A new study has revealed artificial intelligence (AI) is clearly going to continue its rampant rise to prominence amongst businesses.
A staggering 80 percent of enterprises are investing today in AI, with a third of business leaders believing their company will have to invest more within the next 36 months to keep pace with competitors.
And they’re certainly confident, with companies expecting a 99 percent ROI in the next five years for every dollar invested today and 187 percent ROI over the next 10 years.
The results came from a survey of 260 large global organisations that was conducted by Vanson Bourne on behalf of Teradata.
Despite this growth, respondents are expecting a number of barriers to adoption of AI technology and looking to strategise against those issues by creating a new C-suite position labelled the chief AI officer (CAIO) to streamline and coordinate AI adoption.

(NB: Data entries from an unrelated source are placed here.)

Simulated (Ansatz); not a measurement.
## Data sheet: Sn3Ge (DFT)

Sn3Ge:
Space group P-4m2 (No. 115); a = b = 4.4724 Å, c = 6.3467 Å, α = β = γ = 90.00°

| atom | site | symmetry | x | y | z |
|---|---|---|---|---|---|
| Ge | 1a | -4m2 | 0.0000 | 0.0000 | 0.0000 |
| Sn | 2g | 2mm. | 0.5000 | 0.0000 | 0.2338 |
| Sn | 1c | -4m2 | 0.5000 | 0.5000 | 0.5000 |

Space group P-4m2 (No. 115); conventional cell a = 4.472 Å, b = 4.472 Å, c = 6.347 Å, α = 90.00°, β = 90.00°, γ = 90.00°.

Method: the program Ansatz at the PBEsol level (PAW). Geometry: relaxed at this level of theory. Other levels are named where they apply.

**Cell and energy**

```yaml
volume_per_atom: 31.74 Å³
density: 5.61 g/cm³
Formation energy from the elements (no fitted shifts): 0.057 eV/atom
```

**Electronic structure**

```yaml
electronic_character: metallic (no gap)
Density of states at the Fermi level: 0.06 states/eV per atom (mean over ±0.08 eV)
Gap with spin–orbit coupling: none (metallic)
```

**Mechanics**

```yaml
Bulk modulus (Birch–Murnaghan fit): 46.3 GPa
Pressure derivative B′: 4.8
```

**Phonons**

“There is an important trend emerging evident in this report — enterprises today see AI as a strategic priority that will help them outpace the competition in their respective industries,” says Atif Kureishy, vice president of Emerging Practices at Think Big Analytics, a Teradata company.
“But to leverage the full potential of this technology and gain maximum ROI, these businesses will need to revamp their core strategies so AI has an embedded role from the data center to the boardroom.”
The industries where respondents expect to see the most impact from AI are IT, technology and telecoms (59 percent), business and professional services (43 percent), and customer services and financial services tied for third (32 percent).
In terms of where businesses expect AI to drive the most revenue, product innovation/research and development came out on top with 50 percent, followed by customer service with 46 percent and supply chain and operations on 42 percent.
According to Vanson Bourne, this mirrored some of the top areas of current AI investment, which include customer experience (62 percent), product innovation (59 percent) and operational excellence (55 percent).
“As we continue to adopt AI solutions across our business, we're finding it is a proven differentiator for creating opportunities to streamline our operations and drive revenue,” says Nadeem Gulzar, head of Global Analytics at Danske Bank.
“Finding the right talent is always a challenge in emerging tech fields and having service-based options, as well as off-the-shelf, will be important to fill the gap as we continue to invest in this technology.”
42 percent of the businesses that are already investing in some form of AI say there is lots of room for further implementation across the business, while 30 percent of all businesses still believe that their organisation isn’t investing enough in AI.
Business leaders appear to be nonchalant about the impact AI and automation will have on employee morale, with just 20 percent seeing this as a barrier.
The leading barriers to AI adoption were deemed a lack of IT infrastructure with 40 percent and a lack of access to talent with 34 percent, followed by lack of budget on 30 percent, complications around policies and regulations with 28 percent, and impact on customer expectations on 23 percent.
Currently the CIO (47 percent) and CTO (43 percent) are leading the effort towards AI adoption, but but 62 percent of respondents say they are planning to hire a dedicated CAIO to lead the effort in the future.